Comment by wizzwizz4

2 months ago

You can guarantee that all the cases in the code are tested. That doesn't necessarily mean that all the behaviour is tested. If two implementations use very different approaches, which happen to have different behaviour on the Mersenne primes (for deep mathematical reasons), but one of them special-cases byte values using a lookup table generated from the other, you wouldn't expect mutation testing to catch the discrepancy. Each implementation is still the local optimum as far as passing tests is concerned, and the mutation test harness wouldn't know that "disable the small integer cache" is the kind of mutation that shouldn't affect whether tests pass.

There are only 8 32-bit Mersenne primes, 4 of which are byte-valued. Fuzzing might catch the bug, if it happened to hit one of the four other 32-bit Mersenne primes (which, in many fuzzers, is more likely than a uniform distribution would suggest), but I'm sure you can imagine situations where it wouldn't.

4 comments

wizzwizz4

boxed 2 months ago

> but one of them special-cases byte values using a lookup table generated from the other, you wouldn't expect mutation testing to catch the discrepancy

Sure you would. If the mutation tester mutates that lookup table. Which is quite easy to do, and which mutmut will do (if that lookup table is inside a function, because mutmut is based on mutant schemata).

wizzwizz4 2 months ago

If the mutation tester mutates that lookup table, then that will eventually lead to all entries in the lookup table being tested. That does not mean that the four divergent values outside the lookup table will end up being tested.

JonChesterfield 2 months ago

I think if you hit full path coverage in each of them independently and run all the cases through both and check they're consistent you're still done.

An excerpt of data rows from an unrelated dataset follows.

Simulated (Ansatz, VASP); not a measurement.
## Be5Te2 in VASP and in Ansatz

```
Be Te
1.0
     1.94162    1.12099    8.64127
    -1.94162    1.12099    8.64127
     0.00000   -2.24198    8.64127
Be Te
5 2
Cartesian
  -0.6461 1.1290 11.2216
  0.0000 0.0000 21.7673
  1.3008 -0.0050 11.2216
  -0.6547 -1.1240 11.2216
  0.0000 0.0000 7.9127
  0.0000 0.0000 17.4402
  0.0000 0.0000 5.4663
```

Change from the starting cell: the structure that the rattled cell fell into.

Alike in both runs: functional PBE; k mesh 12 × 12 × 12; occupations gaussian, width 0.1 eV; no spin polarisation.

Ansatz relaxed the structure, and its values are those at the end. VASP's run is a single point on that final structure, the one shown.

Or branch coverage for the lesser version, the idea is still to generate interesting cases based on each implementation, not based solely on one of them.

wizzwizz4 2 months ago

If the buggy implementation relies indirectly on the assumption that 2^n - 1 is composite, by performing a calculation that's only valid for composite values on a prime value, there won't be a separate path for the failing case. If the Mersenne numbers don't affect flow control in a special way in either implementation, there's no reason for the path coverage heuristic to produce a case that distinguishes the implementations.